Wednesday, March 12, 2025

Campaign has failed to end food poverty; 20mn don’t get enough food

An anti-hunger initiative implemented by the current federal government failed to meet its key objective of ending food poverty, studies show.

President Peña Nieto announced the National Crusade Against Hunger (CNCH) in December 2012 as the main anti-poverty strategy of his administration.

The program, which had five main objectives including the total elimination of hunger through adequate food availability, was officially launched the following month at an event in Chiapas.

But almost six years later, there are still more than 20 million Mexicans who don’t have access to enough food, statistics show.

Several audits and assessments conducted during Peña Nieto’s six-year term revealed a range of problems in the design and implementation of the CNCH but the problems were not corrected, the newspaper Reforma reported today, and so the crusade failed to achieve its goals.

In addition to eradicating hunger, they included eliminating childhood malnutrition and increasing food production and income of small farmers.

Two years after the initiative was implemented, the National Council for the Evaluation of Social Development Policy (Coneval), a government agency, warned that the CNCH was not making progress on its key objective of eliminating hunger.

“In terms of . . . the impact of the crusade, a two-percentage-point reduction in extreme poverty is observed but no effect is observed in the indicator regarding a lack of access to food,” a Coneval 2015 report said.

Later in 2015, the Federal Auditor’s Office (ASF) said that there were problems in the design of the crusade, which was implemented by the Secretariat of Social Development (Sedesol), and that there was no clear information about how its budget was being used.

The ASF also warned that the crusade’s coverage was limited to less than 60% of the population it targeted and that 50 programs participating in it weren’t supplying any data that allowed the impact on people’s lives to be measured.

In its 2016 public accounts report, the ASF said that Sedesol failed to adequately follow up on the implementation of its CNCH programs and that it had again failed to report the total budget that had been allocated to the crusade.

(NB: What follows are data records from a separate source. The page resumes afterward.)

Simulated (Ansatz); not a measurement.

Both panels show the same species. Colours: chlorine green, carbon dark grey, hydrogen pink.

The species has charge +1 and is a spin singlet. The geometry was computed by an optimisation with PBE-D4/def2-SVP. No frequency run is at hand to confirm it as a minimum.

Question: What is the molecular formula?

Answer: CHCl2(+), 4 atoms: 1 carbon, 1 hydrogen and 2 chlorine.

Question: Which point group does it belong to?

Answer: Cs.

Late last month, the auditor’s office advised Sedesol to modify or terminate the program because more than five years after it started it was still plagued by the same problems in its design and implementation that undermined its effectiveness.

Alejandro Gómez, an expert in social development policy, said the crusade could only be described as a failure.

“. . . The ultimate indicator of success of the crusade, precisely [levels of] food poverty and access to food, did not improve substantially . . .” he said.

Source: Reforma (sp)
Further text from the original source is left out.